Day Three hundred and three - Dreary town

There's a story I've been meaning to tell here for quite a while now, but I always end up forgetting to do so for some reason. I've made any number of mental notes, but they always evaporate from my mind. So there's this guy that leaves on my street, right? He lives just up the road. Good looking guy, maybe getting a bit pudgy with the years, but still, a guy most women would find interesting. Married - though whether happily or not I wouldn't be able to say - to a gorgeous girl, who was in fact an online 'friend' of mine, though we never talked. They have a beautiful daughter, and I often see him down at the supermarket, or walking their dogs. What's so special about this guy, you might ask, that merits this attention? Well, you see, he was one of my high school bullies. I met him when I first started my eighth grade, and I think I might have illustrated way back when I wrote about that time, just how awful the school I went to was, and how pretty much everyone in my class was 2-3 years older than I was. Well, one of my classmates was... let's call him Henry. He was already one of the tallest in class, and certainly one of the strongest. I got to know just how strong he was first hand right from the start : the moment this motherfucker laid eyes on me, he punched right on the side of the arm, as hard as he could. That was a ritual that lasted the whole year, what an immense joy that was. After eighth grade, though, I never saw him again, I don't think. And aside from a few moments of PTSD flashbacks where I vividly and painfully remember each punch he gave me, I rarely ever thought of this guy.
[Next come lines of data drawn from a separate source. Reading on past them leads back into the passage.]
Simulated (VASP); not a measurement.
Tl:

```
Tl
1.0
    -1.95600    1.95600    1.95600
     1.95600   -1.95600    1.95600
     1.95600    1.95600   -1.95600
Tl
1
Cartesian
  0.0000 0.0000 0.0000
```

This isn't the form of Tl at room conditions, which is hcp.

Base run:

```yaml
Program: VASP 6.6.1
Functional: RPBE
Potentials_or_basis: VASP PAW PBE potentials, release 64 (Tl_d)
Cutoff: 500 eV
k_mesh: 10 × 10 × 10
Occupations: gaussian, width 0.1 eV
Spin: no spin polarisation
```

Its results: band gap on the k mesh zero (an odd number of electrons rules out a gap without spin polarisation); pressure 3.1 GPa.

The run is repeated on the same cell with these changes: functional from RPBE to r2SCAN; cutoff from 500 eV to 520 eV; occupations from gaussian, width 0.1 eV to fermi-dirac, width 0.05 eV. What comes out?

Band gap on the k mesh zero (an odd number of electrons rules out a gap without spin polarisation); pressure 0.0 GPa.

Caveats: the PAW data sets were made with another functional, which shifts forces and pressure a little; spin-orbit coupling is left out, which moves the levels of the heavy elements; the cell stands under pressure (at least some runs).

But a few years back I came across him right here on the street where we lived in, him with his amazing, hot wife, and he recognized me at once. So did I, but I did him the courtesy of pretending I didn't know him. The guy didn't pay me in kind, and moved towards me. And as he approached me, I saw him reaching out a hand towards me, as if we were long lost friends. The girl was beside him, an expectant look in her face. I left the hand hanging where it was presented to me. I looked at him, he's still an imposing figure, and though I've grown to be just as tall as he is, that teenage part of me still felt intimidated. I asked him what the fuck he wanted, and he genuinely seemed to feign confusion. Maybe he expected me to welcome him with open arms. For long moments his hand still hung extended, a slight look of perplexity crossing his eyes. Get the fuck outta here, I told him. And straight to the girl's face I told her how this fucker basically ruined my day every single day. But that was twenty five years ago, Henry says, thinking it would somehow make things ok. 

There are things that I just don't get. I mean, this guy was always a lunk. I'm not the sharpest tool in the shed neither, but this guy was pretty much the epitome of the guy who'd only get by on his looks, a harebrained piece of beefcake. He was a pretty bad student, and not that I wasn't either, but already by then I was so incredibly arrogant because I used to think I could run rings around anyone there, at least on an intelectual level. Sure, I didn't know maths of physics, but I was already reading philosophy and more erudite literature. And true, maybe I didn't get everything I read, but oh oh oh, the sense of arrogance and superiority it granted me... and yet this fucker, I came to learn, got a degree in some form of engineering and the other, got the kind of life I could never dream of. Man, out of all the things I could have chosen to be, why did I have to choose mediocrity? The very thing I loathe the most.